Rational
Dress
I don't know who invented high heels, but all
women owe him a lot.
Marilyn Monroe
In summer 2019 I spent
a week in Wiesbaden, working. I was helping to describe for auction a collection
of nineteenth century documents and correspondence originally sold off in the
1970s to pay the bills of declining and defunct Russian monasteries on Mont
Athos. In lunch breaks and evenings I
did my usual thing, strolling the city and taking in people and surroundings.
In a busy midday
pedestrianised shopping area a woman appears out of the crowd coming towards
me: tall, slender, dressed in an immaculately well-cut, dark blue and seemingly
brand new niqab. The man walking beside her is considerably shorter, hunched
over his smartphone, dressed according to regulations: a bit of stubble,
tee-shirt, jeans, and trainers. My rapid visual profiling doesn’t take in the
logo on the trainers so I don’t know if there is a brand he might favour.
The rules are sensible
which permit young men to dress in ways which are practical for life in any
European city. It means they can run after a bus, vault a barrier to cross a
road. They can pick up children with ease, put them on their shoulders and,
perhaps most importantly, kick a ball around.
I just wish the rules
were a bit more considerate about female dress. The niqab can look very
stylish; so too can high heels. But both are impractical. I guess the niqab can
be very hot inside on a climate warming summer day and that reminds me of how
on hot days in school, decades ago, we were always agitating for permission to
take off jackets and ties. More importantly, the niqab is isolating. I will
come to that.
I glance back at the
woman. She is staring at me, intensely, her eyes a perfect study in black and
white because those eyes are beautifully picked out with kohl. But I can’t
place the look as angry or friendly or just inquisitive - there is no facial
gesture to help out. I’m stumped to understand why I should be worth a very
frank stare. She has only her gaze to work with and I can’t interpret it. Maybe
it’s the fact that I’m wearing sunglasses that encourages a stare, since from
her point of view there is no eye contact and so she can’t figure out my gaze
either.
Then as we pass each
other, a penny drops and I laugh. I’m old and male and pale and I’m wearing a
Panama hat, a proper one with a broad black band. Hitherto I have understood
the Panama as standard issue for bald-headed elderly gentlemen on sunny days.

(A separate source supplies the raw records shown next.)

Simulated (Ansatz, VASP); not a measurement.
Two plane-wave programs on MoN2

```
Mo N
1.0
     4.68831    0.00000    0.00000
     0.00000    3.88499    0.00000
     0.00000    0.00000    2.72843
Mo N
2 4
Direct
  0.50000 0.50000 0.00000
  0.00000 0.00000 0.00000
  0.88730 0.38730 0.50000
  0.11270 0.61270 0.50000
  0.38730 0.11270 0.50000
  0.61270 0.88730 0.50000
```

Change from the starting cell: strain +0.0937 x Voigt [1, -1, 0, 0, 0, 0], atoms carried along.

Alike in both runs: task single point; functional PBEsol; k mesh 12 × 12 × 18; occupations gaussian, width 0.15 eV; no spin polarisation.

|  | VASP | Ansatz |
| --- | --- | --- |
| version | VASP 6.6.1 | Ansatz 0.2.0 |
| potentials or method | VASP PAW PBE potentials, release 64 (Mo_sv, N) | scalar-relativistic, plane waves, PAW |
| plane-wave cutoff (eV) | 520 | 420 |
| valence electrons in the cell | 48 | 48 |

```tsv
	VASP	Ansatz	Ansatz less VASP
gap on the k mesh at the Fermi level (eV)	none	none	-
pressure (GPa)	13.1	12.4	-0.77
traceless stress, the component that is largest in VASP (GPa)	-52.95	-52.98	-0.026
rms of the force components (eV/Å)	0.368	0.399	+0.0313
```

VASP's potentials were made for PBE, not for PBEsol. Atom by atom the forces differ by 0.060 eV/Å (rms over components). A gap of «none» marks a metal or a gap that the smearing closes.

But I realise that on my stroll today I haven’t actually seen one. Maybe a
Panama is not a German thing, even for elderly bald-heads. Perhaps it’s like
this: she is my first niqab of the day and I am her first Panama. It’s the hat
which causes the stare.
People do sometimes
call out to me when I’m wearing a hat; there seems to be something about hats
(or at least, my hats) which frees people to address you. In the central park,
later the same day, a young woman sitting on a bench and making out with a boyfriend
calls after me, Bonjour, though I am
too slow to turn, lift my hat, incline my head, and reply - as one ought - Bonjour, Mam’selle. Anyway, it shows
that there’s at least one other person in this city who reckons a Panama
notable and, interestingly, French.
That brings me to the
point I skipped over. We are often led to believe that in modern urban
environments people walk around as if no one else exists, isolated monads who
don’t interact. That is not quite right. A lot goes on, an awful lot. I give an
example relevant to what I want to say.
If in the street a
child is behaving in a way which is charming, delightful or just funny, I will
almost certainly smile at whoever is doing the parenting. That is surely very
common, not an eccentricity. It is also the case that the parent will
acknowledge the compliment about the child which the smile implies - they will
smile back. Some who are more bold will end up exchanging a few words, not
quite “passing the time of day” but about things specific to the child, like
age or name. If I smile at a parent who happens to be wearing hijab, she will
smile back.
When women wearing
hijab began to appear at shop tills in London and then where I live, I behaved
at first in a correct but very restrained manner, as if attending a vicarage
tea-party. I didn’t engage, thinking it might be unwelcome. Now I will pass the
time of day, sometimes crack a joke, encouraged by the fact that there is
usually a smile on offer and even a riposte. It’s quite a good idea for old white
males in Panama hats to behave as if they might be ordinary human beings. We
can at least try to Pass.
The woman in the niqab
is pretty much excluded from the small change of everyday life. It really makes
a very big difference that you can’t see a face and from the face gauge whether
a compliment or a joke would be appreciated or has gone down well. Leave aside
that the man in tee-shirt, jeans, and trainers might not approve. Leave aside
that she is not going to initiate any exchange anyway. The face covering
inhibits any exchange. I suppose that is its purpose.
The exclusion is not
total: if there are women wearing hijab on the streets they do engage with
women wearing the niqab and vice versa (I’ve seen this on strolls elsewhere).
Perhaps the best hope for the future is that women who wear headscarves enable
women fully covered to change their style, at least for everyday street life.
Maybe the niqab would then become something reserved for special days, a
reminder of the past, like the traditional dress that jeans-and-trainers males
put on for formal occasions. It would cease to be a burdensome obligation of
everyday life. In the same way, though I can't understand why anyone would want
to wear impractical high heels for shopping or work - and most certainly should
not be obliged - it’s understandable that someone might want to wear them for
special occasions, even if they end up being kicked off and abandoned.
But there are more ways
of bringing on cultural change than imagined in my philosophy. In that same
lunch break stroll a five-abreast group of teenagers are coming towards me; in
the middle a tall, smiling, noisy girl has combined hijab with bright yellow
stiletto heels - or perhaps, vice versa.
This re-written version pasted in on 27 January 2023 replaces the original post. The substance is unchanged but the prose has been restyled.